Self-Driving Car Engineer Nanodegree Program
The method for generating points in this model is based on the advice given in the project walkthrough video. However, many changes were made to fine-tune performance and answer acceleration and jerk thresholds were maintained while traveling for miles without incident. In testing, the car has been able to travel more than 25 miles without incident; the only caveat comes from when vehicles in the simulator cut off our car, in which case there exists no choice but to slam on the brakes and incur a jerk violation.
The anchor points are spaced 40m apart, 10m further than the classroom example, which gives the car smoother (less jerky) movements with the tradeoff that the vehicle may briefly kiss lane lines during sharper curves. This value is increased to 50m during lane changes to ensure smoother curves.
The velocity of the vehicle in the planner is calculated based on the expected velocity at the simulator's previous points, not necessarily the currently given car speed. This allows us to space path points apart with full control over the acceleration curve. In normal following, velocity shifts are capped at 0.25mph +/- between points. During lane changes, this is reduced to 0.15mph to limit jerkiness while moving laterally.
The path generation is limited to generating points for a given speed and lane position. The determination of safe speed and lane position is predetermined by the planner using a state machine.
The planner has three defined states: Follow, PrepareLaneChange, and LaneChange, which transition in the following way:
The default state is Follow, in which the car will follow the speed of the lead car, or otherwise proceed at the speed limit. If the car becomes too close (less than 30m away), the car will reduce speed slightly to grow a gap. This gives us ample stopping distance without having to slam on the brakes uncomfortably.
If the lead car is traveling below the speed limit, the planner will transition from the Follow state to the PrepareLaneChange state, and keep track of the current fastest lane adjacent to the car's path. In this state, the car will immediately transition to making a lane change if the following conditions are met, indicating a safe lane change is possible:
- The desired lane's lead car is at least 15m in front
- The desired lane's tailing car is at least 15m behind
- The current lane's lead car is at least 15m in front, such that we will not risk hitting it while
- There is less than a 15mph difference in lane speeds, or the vehicle is traveling at a low enough speed that jerk will not be a concern.
While these conditions are not met, the car in PrepareLaneChange state will drive similarly to the Follow state, except that it will slow down to the desired lane's speed if necessary to initiate the lane change.

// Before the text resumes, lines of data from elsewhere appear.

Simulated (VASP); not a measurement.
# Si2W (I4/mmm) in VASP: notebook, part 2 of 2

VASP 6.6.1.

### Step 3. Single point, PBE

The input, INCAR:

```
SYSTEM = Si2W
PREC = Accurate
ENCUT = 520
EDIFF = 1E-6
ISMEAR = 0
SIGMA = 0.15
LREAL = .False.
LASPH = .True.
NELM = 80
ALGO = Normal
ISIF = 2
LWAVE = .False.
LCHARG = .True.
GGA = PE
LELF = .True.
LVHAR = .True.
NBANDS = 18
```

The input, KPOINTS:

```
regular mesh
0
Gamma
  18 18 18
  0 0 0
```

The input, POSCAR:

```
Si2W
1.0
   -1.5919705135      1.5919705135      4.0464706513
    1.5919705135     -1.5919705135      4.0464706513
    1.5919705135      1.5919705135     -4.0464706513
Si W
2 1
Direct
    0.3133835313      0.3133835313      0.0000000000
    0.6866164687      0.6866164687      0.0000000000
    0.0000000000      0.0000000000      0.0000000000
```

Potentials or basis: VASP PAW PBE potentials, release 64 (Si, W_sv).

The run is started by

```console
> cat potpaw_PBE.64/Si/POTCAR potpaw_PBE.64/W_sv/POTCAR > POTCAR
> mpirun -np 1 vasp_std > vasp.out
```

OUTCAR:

Once transitioning to the LaneChange state, the anchor generation starts plotting points in the desired lane instead of the correct lane, and waypoints are spaced slightly further apart for a smoother curve; in addition, the velocity change rate is reduced to prevent heavy acceleration or braking during the lane change. Most importantly, the desired lane is now static, and the planner will no longer check for faster lanes during the maneuvar. This prevents the car from starting a lane change and swinging back out aggressively when other vehicles speed up / slow down and make the other lane more desirable, but it does come with the drawback that the vehicle may complete a full lane change, then immediately lane change back to the previous lane, depending on the behavior of the other vehicles on the road.
The planner automatically transitions back to Follow any time the current lane is the most desirable lane (i.e. is the fastest), and this happens both when a lane change is completed and when a lane change is no longer necessary.